Birmingham’s Rick Carter on recovery of stolen guitar: ‘I didn’t know whether to cry, laugh or jump for joy’
The musician envisioned himself smiling and happy, holding his cherished Santa Cruz guitar in a tight embrace. Carter, a Birmingham singer-songwriter, had reason to be hopeful, although he agonized over the loss of the instrument, which was stolen from his caron the evening of May 19 or the morning of May 20.
Friends, fans and fellow musicians had thrown heartfelt support behind Carter, spreading the word about the theft and blanketing a two-county area with fliers. These folks realized what the acoustic guitar — Carter’s concert companion for nearly 20 years — meant to the hard-working nightclub performer.
“I have never felt so humbled in my life by this experience,” Carter says today. “I just didn’t know that so many people cared. And I never gave up the faith.”

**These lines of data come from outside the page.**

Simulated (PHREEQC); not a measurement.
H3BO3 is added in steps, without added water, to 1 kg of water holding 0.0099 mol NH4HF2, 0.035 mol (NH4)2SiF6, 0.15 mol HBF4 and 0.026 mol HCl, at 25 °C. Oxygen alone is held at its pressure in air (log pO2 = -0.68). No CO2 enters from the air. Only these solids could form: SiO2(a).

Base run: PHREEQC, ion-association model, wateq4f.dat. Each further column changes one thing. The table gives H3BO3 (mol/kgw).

His faith in the world, as a place where good things can happen, has been fulfilled. Carter’s guitar was returned to him on July 9, fully intact and in its distinctive, sticker-covered case.
“I’m relieved,” Carter says. “What a strange odyssey this has been.”
Apparently, a young man from Alabaster — Carter didn’t catch his name — bought the guitar and case from an unknown seller at a pool party in Alabaster in late May. He paid $100 for the case and its contents, because he’d always wanted to learn how to play guitar.
This, at least, is what the man told Carter on Wednesday during an early evening phone call.
“He said, ‘I think I have your guitar,'” Carter says. “‘I saw a reward flier at the gas station by my house. I finally decided I wanted to do the right thing and call you up.'”
Carter’s initial reaction was to proceed with caution; he’d fielded plenty of false leads, prank calls and scam offers after the Santa Cruz went missing. Also, this caller was looking for some reward money, although he didn’t demand the $500 Carter had offered on his fliers.
“He said, ‘No, I really do have your guitar,’ so I said, ‘Meet me at the Pelham Walmart in 30 minutes. I’ll give you $300 for it,'” Carter says. “And here I see this young kid come up with my guitar. I swear, my heart just dropped. I didn’t know whether to cry, laugh or jump for joy.”
According to Carter, the young man was shaking during their encounter. He repeated, once or twice, that he didn’t steal the guitar — a well-worn instrument Carter had nicknamed “Old No. 1,” with a hole in the body just about the size of the owner’s thumb.
“My main objective was to get my guitar back,” Carter says, “but you know what made me believe his story? When you first learn to play guitar, you will lodge a pick in the strings near the headstock. A thief would never know to do that. When I opened my guitar case, there was my blue pick lodged in the strings, like a beginner was trying to keep up with it.”
Of course, Carter adds, “I’m the kind of guy who never believes anybody’s guilty.”
He was cheered, as well, to find other stolen items in the case, including capos and an old cassette from his longtime band, Telluride.
“The guitar was exactly like I left it,” Carter says. “It still had my sweat on it. They didn’t even wipe it down.”
Within 10 minutes or so, the deal was done. The young man left with $300 in his pocket, and No. 1 was back in Carter’s arms again.
The musician quickly posted a photo on Facebook to celebrate, bearing this message: “Guess what I just got back!! To the many friends who showed their love it’s paid off! God Bless#1 is back home!!”
And within a couple of hours, Carter and his Santa Cruz were back on the job again, hosting a singer-songwriter night at Bar 31 in Vestavia Hills. The first song he played that night: Van Morrison’s “Bright Side of the Road.”
“It was so wonderful,” Carter says. “People came up in abundance, just to see the guitar and see me smile. When I got there, somebody had made a sign that said, ‘Welcome back, No. 1.’ It was a big ol’ sign, and people wanted to take pictures. The guitar has become an iconic figure. It’s got a life of its own.”
Carter, 60, has vowed to never leave the guitar in his car again. Nor will he walk away from an unlocked vehicle at his home in Indian Springs Village, as Carter did on the night of the theft.
He still hasn’t recovered his wallet, which was tucked into the stolen guitar case with $300 in the billfold. However, a Good Samaritan found and returned Carter’s driver’s license and some other ID cards, which had been dumped on the side of a highway in Shelby County.
Carter’s planning to install a locator chip in the Santa Cruz and its case, at the advice of the guitar company. He also has a couple of couple of song ideas brewing, about the instrument that finally made its way home.
Mostly, though, Carter says he’s feeling thankful.
“I couldn’t be more blessed or happy,” he says. “I was so broken-hearted and now it’s the exact opposite of that. I’m in a wonderful place right now.”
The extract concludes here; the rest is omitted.